Torrent's tough conditions in 9-cargo tender

Vol 20, PW 18 (01 Jun 17) Midstream & Downstream

Torrent Power is expected to publish a nine-cargo LNG tender this month (June) under Phase-II of its plan to import 38 cargoes by 2021.

Torrent wants standard DES cargoes over 12 months from January to December 2018 - binding offers must be submitted for each month of the year. Whoever responds is free to quote less than nine cargoes but must quote a price linked to Brent, trading at $51.52/barrel on May 31.

As before, tough conditions will be attached to this tender. Torrent, it seems, continues to insist the price formula should include no 'constant' or fixed premium - considered a given with most LNG deals.

Any demand for a 'constant' will automatically render the offer invalid. Most LNG deals include a 'constant' in the range of $0.10/mmbtu to $1.00/mmbtu, or more.

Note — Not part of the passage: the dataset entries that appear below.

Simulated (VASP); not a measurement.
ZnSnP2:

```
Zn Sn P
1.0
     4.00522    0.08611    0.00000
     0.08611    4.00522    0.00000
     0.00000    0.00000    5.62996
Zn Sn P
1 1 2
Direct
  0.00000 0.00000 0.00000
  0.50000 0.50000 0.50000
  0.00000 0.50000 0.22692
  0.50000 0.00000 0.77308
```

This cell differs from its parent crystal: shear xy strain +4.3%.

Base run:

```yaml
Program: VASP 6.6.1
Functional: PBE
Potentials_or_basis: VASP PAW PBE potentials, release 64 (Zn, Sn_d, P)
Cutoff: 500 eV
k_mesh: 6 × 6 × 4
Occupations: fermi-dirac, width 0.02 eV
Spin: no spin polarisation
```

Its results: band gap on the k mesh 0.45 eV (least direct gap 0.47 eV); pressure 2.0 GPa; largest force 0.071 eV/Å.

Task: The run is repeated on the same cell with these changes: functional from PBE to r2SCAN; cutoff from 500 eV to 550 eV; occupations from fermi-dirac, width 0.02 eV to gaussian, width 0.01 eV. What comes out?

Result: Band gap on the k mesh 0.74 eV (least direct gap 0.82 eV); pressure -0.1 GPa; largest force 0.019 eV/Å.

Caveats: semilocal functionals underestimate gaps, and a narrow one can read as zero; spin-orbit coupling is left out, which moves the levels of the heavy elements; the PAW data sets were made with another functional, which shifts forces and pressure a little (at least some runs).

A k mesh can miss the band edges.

"Everybody pays a constant," GAIL tells us. "Even we will pay a 'constant' for our Sabine Pass and Cove Point deals." Yet Torrent's demand will prevail, we hear, because it has a monopoly.

"Which other gas-based power company buys LNG directly?" asks a potential bidder. "Torrent is also operating in a buyers market and this is a huge advantage.

Torrent will dictate the terms!" Once Torrent selects its supplier it will work out a detailed ADP (Annual Delivery Plan) for 2018 with a cargo at Dahej every 41 days.